I read this elsewhere on the net:

Example: Take a 10 gallon tank, by the math you could put 2 - 18 watt Normal Output Flourescent bulbs over it and have 3 + WPG "mathematically" but you still only have 18 watts of "intensity. You will not be able to grow many varieties of plants successfully in this tank even though you are at the 3 WPG that we are looking for. Now if you take that same 10 gallon tank and put a 1 X 36 watt Compact flourescent over it you now have the same amount of watts total but you have 36 watts of "Bulb Intensity" in which you can grow virtually any plants you choose.

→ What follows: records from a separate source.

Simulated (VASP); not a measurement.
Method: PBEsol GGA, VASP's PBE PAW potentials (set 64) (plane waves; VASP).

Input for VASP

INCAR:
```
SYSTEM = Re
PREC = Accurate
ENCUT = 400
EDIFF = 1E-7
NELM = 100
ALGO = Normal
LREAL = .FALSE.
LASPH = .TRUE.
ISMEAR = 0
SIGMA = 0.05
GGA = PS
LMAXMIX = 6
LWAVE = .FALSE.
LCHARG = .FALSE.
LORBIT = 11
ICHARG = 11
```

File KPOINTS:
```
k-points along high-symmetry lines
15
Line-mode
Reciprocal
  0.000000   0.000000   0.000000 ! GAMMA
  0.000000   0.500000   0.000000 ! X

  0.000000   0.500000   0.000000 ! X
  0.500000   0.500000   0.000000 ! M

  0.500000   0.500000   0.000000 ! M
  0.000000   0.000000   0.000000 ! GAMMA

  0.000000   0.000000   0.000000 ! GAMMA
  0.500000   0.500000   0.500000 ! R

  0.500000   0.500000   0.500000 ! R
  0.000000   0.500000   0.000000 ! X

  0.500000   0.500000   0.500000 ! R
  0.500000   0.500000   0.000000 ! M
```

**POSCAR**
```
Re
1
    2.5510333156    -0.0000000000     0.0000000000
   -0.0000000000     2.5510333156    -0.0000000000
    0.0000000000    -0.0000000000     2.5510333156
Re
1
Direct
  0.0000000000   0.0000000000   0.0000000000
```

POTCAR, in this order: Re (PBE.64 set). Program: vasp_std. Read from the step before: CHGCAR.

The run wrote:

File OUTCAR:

What does that mean? Can anyone explain to me in layman's terms what this guy is saying?
 
It means that "the net" is thoroughly confused. If someone thinks they can't grow plants with 36 watts of T8 over a 10 gallon tank then they need to study more about light and more about plants. Maybe they need to study more about CO2 as well. :wideyed: Here's a question for you: Do you think algae can tell the difference between two 18 watt bulbs and one? Lets go extreme: What about if I light theat10G tank with 10 of those bulbs. Do you think there'll be a difference? Let's get real.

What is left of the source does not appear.